Reader David asked an interesting question in the Ask Lucky forum:
Quick question. I boarded a Royal Maroc flight from Doha to Casablanca and at the gate the lady asked me if I had been consuming alcohol. I had been but said no and continued on to board the plane with no problems.
What was the purpose of the question? And what would have happened if I said yes?!
There are a couple of reasons I find the question worth addressing in a post. The whole topic of drinking before and during flights is an interesting one, given the ways different airlines handle it.
Why did the gate agent ask about drinking?
The short answer is that the gate agent may have been concerned that you were intoxicated. While you can drink before a flight (assuming it’s in a country where alcohol is legal), you can be denied boarding if you appear intoxicated.
Of course that’s still something that’s left open to interpretation. After all, there’s no breathalyzer at the gate you have to “pass” to get on a plane.
So my guess here is that the gate agent may have smelled alcohol on your breath. There’s nothing wrong with that, as it’s possible to smell like alcohol even after just one drink.

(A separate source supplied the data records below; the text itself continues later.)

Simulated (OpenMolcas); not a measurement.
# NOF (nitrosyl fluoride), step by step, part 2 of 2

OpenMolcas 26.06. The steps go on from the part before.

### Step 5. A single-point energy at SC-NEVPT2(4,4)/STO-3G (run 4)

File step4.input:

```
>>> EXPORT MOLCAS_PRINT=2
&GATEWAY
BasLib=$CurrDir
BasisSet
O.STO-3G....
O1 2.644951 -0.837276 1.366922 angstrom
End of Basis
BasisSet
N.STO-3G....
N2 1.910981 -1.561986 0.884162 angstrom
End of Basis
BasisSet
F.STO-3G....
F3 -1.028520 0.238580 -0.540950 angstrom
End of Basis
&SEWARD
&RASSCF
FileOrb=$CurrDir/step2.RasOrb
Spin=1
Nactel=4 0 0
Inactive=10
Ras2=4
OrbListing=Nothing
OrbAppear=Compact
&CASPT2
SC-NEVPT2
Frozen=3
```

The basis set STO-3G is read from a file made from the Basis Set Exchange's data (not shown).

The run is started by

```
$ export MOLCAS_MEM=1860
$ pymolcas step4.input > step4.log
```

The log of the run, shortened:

Chances are that the gate agent was looking to see how you responded to that question. If you responded nicely and didn’t escalate the situation, chances are they’re not going to have an issue one way or another. Meanwhile if you respond aggressively, that’s when there could be a problem.
So simply put, the gate agent may have been concerned that you were intoxicated, so then wanted to see how you’d respond when confronted about that. Since you responded nicely, everything was okay.
What would have happened if you said yes? Probably nothing. If you responded in a coherent and friendly way “yes, I had two drinks in the lounge and feel totally fine,” they probably wouldn’t have had an issue either.
At least that’s my general experience, and matches everything I’ve heard. Airlines don’t really care if you board after having a few drinks, they just care if you pose any threat to the flight. If you happen to be someone who gets aggressive when you drink, that’s when the problem arises.
I’ve boarded many flights after having a few drinks
I’m not a big drinker. When I’m home I almost never drink (maybe I’ll have a glass of wine or two if I go out to dinner on a Friday or Saturday). But when I fly I do like to maximize the experience. As a result, I’m a bit of a lightweight when it comes to drinking.
So for example, if you’re flying Air France La Premiere out of Paris and have a meal in the lounge, you will have 3-4 glasses of wine, plus some liquor.
And with the lovely confident French service in there, it’s almost not a choice. The Maître D’ takes your meal order, and then suggests the correct pairing with each course. Who am I to question their expertise?
The reality is that if I have 3-4 glasses of wine over the course of an hour, I’m going to be buzzed at a minimum.
But I’m also the type of person who gets happier and calmer when I drink, and not more aggressive.
So even though I’m sure I’ve been in a similar situation many times before, I’ve actually never been questioned… which I guess is sort of surprising.
Some airlines have quirky policies with alcohol
It’s interesting how different airlines approach alcohol.
Asiana, for example, has a policy where flight attendants are supposed to lecture you about the effects of alcohol after they serve you a couple of drinks. They remind you that the effects of alcohol are greater at altitude, and ask if you’re okay continuing to drink. Understandably this can come across in a rather condescending way.
Then you have airlines like Kuwait Airways, which are dry, but actually let you bring your own alcohol. Most airlines only let you drink alcohol served by a flight attendant, while Kuwait Airways has exactly the opposite policy. They’ll only let you drink alcohol you bring yourself and serve yourself (assuming you’re departing from a country where you can legally obtain alcohol).
I tried this during a Shannon to New York flight, simply because I was curious how it would work.
There’s no doubt alcohol causes a lot of problems on commercial flights, including diversions, fights, and more.
However, when it comes down to it the problem is those who get more aggressive with alcohol, rather than those who mellow out when they drink.
The point is, even if you have had a little bit too much to drink, chances are that you won’t actually have problems getting on a flight unless you’re confrontational, or unless you’ve had so much to drink that you can’t walk on a plane, fall asleep on the floor, etc.
So in David’s case, I wouldn’t take it too personally. Even if you had just one or two drinks, it’s possible the gate agent smelled some alcohol, but when she realized you responded calmly, wasn’t worried.
Anyone have a similar experience when it comes to drinking & flying?